Figure 2 shows an example of induced subgraphs and MGSM. We can see that a vertex-searching order corresponds to a path on the multistage graph. Given an order v1-v2-v3-v4, the sequence of induced subgraphs been tested is q1.1, q2.1, q3.1, q4. So, the corresponding path is u0-1.12.13.1-ut.

Fig. 2
figure 2

MGSM example

Theorem 1

Given query Q, target G and M (u0, ut, U, D, W | Q, G). The best vertex-searching order is the minimum weight path on M, from u0 to ut.

Proof

The weight of vertex on M denotes the frequency of induced subgraph of Q. So, the minimum weight path on M means if the Ullmann algorithm follows this search order, it tests the least induced subgraphs. So, the number of recursions calls of Ullmann algorithm is minimized.

4.1 ES-feature

Based on Theorem 1, the optimization of the vertex-searching order can be reformulated as follows:

Problem 1

Given query graph Q (V1, E1, L1), target graph G (V2, E2, L2) and M (u0, ut, U, D, W | Q, G), find a path p from u0 to ut on M, which minimizes.

$$\sum\limits_{{u}_{i}\in P}W\left({u}_{i}\right)$$

w(u) denotes the weight of u, which is equal to the frequency of induced subgraph represented by u. Obviously, it is extremely hard to solve this problem directly using methods such as dynamic programming, because according to the binominal theory, |U| is exponential based on |V1|, besides, w(u) is usually unknown.

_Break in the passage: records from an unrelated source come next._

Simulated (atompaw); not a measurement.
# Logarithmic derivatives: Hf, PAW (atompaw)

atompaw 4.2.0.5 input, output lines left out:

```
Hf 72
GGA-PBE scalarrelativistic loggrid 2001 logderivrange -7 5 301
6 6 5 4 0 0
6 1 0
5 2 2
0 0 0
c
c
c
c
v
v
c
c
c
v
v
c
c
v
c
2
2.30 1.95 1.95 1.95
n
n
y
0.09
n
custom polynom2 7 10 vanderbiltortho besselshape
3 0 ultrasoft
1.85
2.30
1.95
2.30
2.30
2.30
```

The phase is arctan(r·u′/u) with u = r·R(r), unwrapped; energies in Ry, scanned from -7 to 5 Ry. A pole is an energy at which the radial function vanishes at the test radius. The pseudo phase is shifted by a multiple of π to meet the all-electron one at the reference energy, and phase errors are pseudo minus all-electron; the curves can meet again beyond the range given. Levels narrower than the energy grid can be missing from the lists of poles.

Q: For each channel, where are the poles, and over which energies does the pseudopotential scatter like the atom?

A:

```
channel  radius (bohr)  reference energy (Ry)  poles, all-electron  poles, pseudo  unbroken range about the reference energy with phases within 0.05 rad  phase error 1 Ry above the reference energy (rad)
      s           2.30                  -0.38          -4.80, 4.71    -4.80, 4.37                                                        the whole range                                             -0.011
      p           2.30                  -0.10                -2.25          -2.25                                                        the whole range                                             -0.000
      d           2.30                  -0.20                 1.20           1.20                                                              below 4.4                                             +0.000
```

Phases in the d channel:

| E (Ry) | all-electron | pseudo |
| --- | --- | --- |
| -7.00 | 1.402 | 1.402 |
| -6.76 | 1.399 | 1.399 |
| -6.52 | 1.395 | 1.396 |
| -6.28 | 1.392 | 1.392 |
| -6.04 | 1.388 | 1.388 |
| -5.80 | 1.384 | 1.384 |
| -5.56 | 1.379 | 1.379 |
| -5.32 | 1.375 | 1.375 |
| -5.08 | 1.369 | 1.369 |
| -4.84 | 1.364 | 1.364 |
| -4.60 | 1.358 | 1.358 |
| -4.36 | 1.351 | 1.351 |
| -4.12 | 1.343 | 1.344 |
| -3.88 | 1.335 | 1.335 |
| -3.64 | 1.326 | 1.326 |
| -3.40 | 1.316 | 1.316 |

However, if the precise frequencies of certain substructures such as edges or paths are pre-calculated, these could assist in estimating w(u). These pre-counted substructures are referred to as es-features.

For instance, GraphQL and SPath can determine the frequency of each query vertex using neighbor signature filtering, hence their es-feature is the vertex. QuickSI obtains the frequency of each query edge through indexing, hence its es-feature is the edge. TurboISO, through path filtering, can acquire both the frequency of vertices and paths.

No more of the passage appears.